Nigeria’s oil exports offsets OPEC’s cut deal

Fresh data compiled by The Daily Times has shown that rising oil production exports by Nigeria has offset improved compliance in the cut deal by OPEC and non-OPEC.
According to data, OPEC oil output rose in May, the first monthly increase this year.
Both Nigeria and Libya were exempted from making cuts due to political instability and militants’ attacks on production which disrupted oil outputs from the countries.
A drop in output in Angola and Iraq and continued high compliance from Gulf producers, Saudi Arabia and Kuwait, had lifted OPEC’s adherence with the supply cut deal to 95 percent from 90 percent in April.
OPEC pledged to reduce output by about 1.2 million barrels per day (bpd) for six months from January 1, 2018 as part of a deal with Russia and other non-members.
Since the OPEC and non-OPEC deal, oil prices rose, however, rising supply by outside producers like the U. S, has kept prices below the $60 a barrel.
Again, sustained output rise from Nigeria and Libya, now pose further challenges.
To provide additional support for prices, the producers decided at a meeting last week to prolong the deal until
March 2018, which Nigeria and Libya again, were exempted.
However, data showed that both countries have started to recover from the shutdown in May, lifting overall OPEC output by 250,000 bpd to 32.22 million bpd.
The biggest increase came from Nigeria, where the Forcados production stream began loading cargoes for export.

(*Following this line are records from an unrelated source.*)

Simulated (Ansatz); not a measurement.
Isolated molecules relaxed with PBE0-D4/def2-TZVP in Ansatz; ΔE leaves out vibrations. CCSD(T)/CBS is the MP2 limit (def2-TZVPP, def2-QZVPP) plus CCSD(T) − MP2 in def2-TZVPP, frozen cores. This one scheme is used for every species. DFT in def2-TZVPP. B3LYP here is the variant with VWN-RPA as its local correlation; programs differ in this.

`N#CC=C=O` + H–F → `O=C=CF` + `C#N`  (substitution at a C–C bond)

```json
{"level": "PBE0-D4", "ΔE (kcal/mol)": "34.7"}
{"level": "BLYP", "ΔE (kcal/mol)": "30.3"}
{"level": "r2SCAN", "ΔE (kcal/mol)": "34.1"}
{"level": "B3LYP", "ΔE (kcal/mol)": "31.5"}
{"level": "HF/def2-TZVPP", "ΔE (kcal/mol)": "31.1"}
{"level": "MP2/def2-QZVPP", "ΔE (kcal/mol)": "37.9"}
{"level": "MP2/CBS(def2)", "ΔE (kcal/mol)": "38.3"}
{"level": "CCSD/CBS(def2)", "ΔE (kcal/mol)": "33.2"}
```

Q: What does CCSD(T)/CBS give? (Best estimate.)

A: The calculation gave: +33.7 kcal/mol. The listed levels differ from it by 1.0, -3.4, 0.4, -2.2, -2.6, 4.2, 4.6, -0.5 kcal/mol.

The Forcados pipeline had been mostly shut since it was bombed by militants in February 2016.
In Libya, the state oil firm said output had reached 827,000 bpd on Wednesday, around levels last seen in 2014. But production is still half the 1.60 million bpd Libya pumped before the 2011 civil war.
While the exempt nations pumped more, those bound by output targets boosted compliance.
Adherence by OPEC with the deal has been higher than in the past, reaching a record according to the International Energy Agency and other analysts.
In May, Nigeria’s crude oil production rose by 274,000 barrels per day in April, according to data obtained from the Organisation of Petroleum Exporting Countries, OPEC.
OPEC said the increase is the biggest among countries within the oil producers’ group.
According to OPEC’s latest Monthly Oil Market Report for May, Nigeria’s output was put at 1.484 million bpd for April, from 1.21 million bpd in March, which was based on direct communication.
Meanwhile, Angola saw its oil output decrease to 1.651 million bpd in April, from 1.652 million bpd in the previous month.
But the country still retained its status as Africa’s top oil producer, after taking over from Nigeria recently.
The report showed that Saudi Arabia, the biggest producer in the group, recorded the second largest increase in April as it produced 9.946 million bpd, after recording a slide from 9.9 million bpd in March.
Kuwait, on its part, saw its production output rise by 10,000 bpd to 2.710 million bpd.
The United Arab Emirates’ production increased by 15,000 bpd to 2.988 million bpd in April.
OPEC crude oil production decreased by 18,000 bpd, from the previous month to average 31.73 million bpd in April, sources said.
In the report, the oil producers’ group noted that “Crude oil production declined in the UAE, Libya, Iraq and Iran, but increased in Angola and Saudi Arabia.”
OPEC also raised its forecast for oil supply growth from non-members in 2017 but kept its outlook for global crude demand unchanged at 96.4 million bpd.
The cartel is billed to meet in Vienna later this month, to discuss possible extension of output cut.
OPEC announced a production target of 32.50 million bpd at its November 30 meeting, which was based on low figures for Libya and Nigeria and included Indonesia, which has since left.
The Libyan and Nigerian increases mean OPEC output in May averaged 32.22 million bpd, about 470,000 bpd above its supply target, adjusted to remove Indonesia and not including Equatorial Guinea.